Libyan volunteers eager to fight Qaddafi

Author: 
PAUL SCHEMM | AP
Publication Date: 
Wed, 2011-03-02 12:15

The trainers gave them patriotic speeches before putting them to work cleaning machine gun parts.
Even while the rebel army tries to bind together its disparate parts to face off against the forces of Libyan leader Muammar Qaddafi, it has to deal with an influx of eager volunteers filled with enthusiasm for a march to Tripoli, but short on real military experience.
Already, bands of Libyans have picked up weapons and headed west to help rebels in Tripoli and the nearby embattled city of Masrata, although many have run afoul of pro-Qaddafi forces along the 600-mile (1,000-kilometer) journey, especially in his hometown of Sirte.
Training sessions for the volunteers have been set up around Benghazi, but the zeal of the new recruits is being tempered by the caution of the officers — and the need to clean up some rusty weapons and equipment.
“All the Libyan people are volunteers and want to do anything to get military training,” said Col. Mohammed Rifai, a fighter pilot at the military air base, which has also taken on its share of volunteers. He just shook his head about reports of bands of fighters heading off on their own.
“We don’t approve. Coordination is the best thing — but it is a revolution of the people,” he said with a shrug.
So far, the rebel army is just getting organized, with an announcement Tuesday that the Libyan Military Council has been formed to coordinate among the disparate units scattered across the east.
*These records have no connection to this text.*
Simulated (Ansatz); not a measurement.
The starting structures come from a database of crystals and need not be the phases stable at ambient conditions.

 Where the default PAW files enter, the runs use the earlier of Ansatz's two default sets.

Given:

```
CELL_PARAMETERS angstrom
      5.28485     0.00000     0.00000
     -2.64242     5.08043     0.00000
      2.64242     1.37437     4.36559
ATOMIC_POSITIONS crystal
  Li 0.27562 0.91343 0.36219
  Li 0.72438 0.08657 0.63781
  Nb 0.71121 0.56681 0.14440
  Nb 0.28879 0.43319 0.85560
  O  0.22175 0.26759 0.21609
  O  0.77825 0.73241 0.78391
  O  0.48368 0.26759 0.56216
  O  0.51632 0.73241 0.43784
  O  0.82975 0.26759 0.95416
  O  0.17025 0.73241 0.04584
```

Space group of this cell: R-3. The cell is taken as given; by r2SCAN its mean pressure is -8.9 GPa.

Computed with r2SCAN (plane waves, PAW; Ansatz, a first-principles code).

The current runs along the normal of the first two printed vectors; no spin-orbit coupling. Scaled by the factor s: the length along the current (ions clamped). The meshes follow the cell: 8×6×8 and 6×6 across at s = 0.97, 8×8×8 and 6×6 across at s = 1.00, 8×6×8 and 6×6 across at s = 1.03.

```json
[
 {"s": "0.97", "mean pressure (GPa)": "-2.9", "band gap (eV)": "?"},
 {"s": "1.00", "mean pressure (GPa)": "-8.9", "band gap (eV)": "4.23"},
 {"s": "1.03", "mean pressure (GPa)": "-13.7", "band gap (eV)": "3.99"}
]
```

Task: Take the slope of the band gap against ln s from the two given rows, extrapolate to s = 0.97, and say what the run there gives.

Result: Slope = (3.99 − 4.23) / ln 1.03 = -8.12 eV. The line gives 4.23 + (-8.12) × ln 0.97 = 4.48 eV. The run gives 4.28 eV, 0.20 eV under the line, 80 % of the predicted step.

Benghazi, however, is still gripped by a revolutionary fervor less than two weeks since the rout of Qaddafi’s forces and freeing of the east from his control.
Volunteers are still directing traffic and manning checkpoints into the early hours of the morning to make up for the continuing absence of police and traffic cops and cars still drive around waving the newly adopted flag of the old monarchy.
The most fervent are flocking to recruitment centers to sign up as volunteer fighters and already some 5,000 have registered in Benghazi and hundreds elsewhere in the east, according to authorities, despite word that some volunteers have been killed trying to join the fighting in the west.
“I would prefer to go immediately,” said Mohammed Shebeik, 38, as he waited in line in a converted school yard to sign his name, while patriotic songs blared over a loudspeaker. “I hear at least 20 people died in Sirte, but we are not afraid. All of Libya is one hand.” He added that like most Libyans, he learned a bit of weapons training in high school.
Faisal Mohammed, 28, who had already signed his name and sat in the school yard with 100 other recruits waiting for the training to begin, was more blunt.
“If there was a group leaving (to go fight), I would go,” he said.
Next to the training area, Col. Saleh Ashur supervised soldiers and a number of volunteers polishing the rust off the barrels of anti-aircraft guns and greasing up the individual parts.
“Speaking as an officer in the army, I say they have to be organized to attack not just to go out on your own,” he said, with the weariness of age and experience in the face of all that enthusiasm.
He noted the irony that Qaddafi had ordered weapons training for all high school students, and “now the training is being turned against Qaddafi,” but he said once their five-day refresher course was complete, the volunteers would be asked to go home and wait for a call.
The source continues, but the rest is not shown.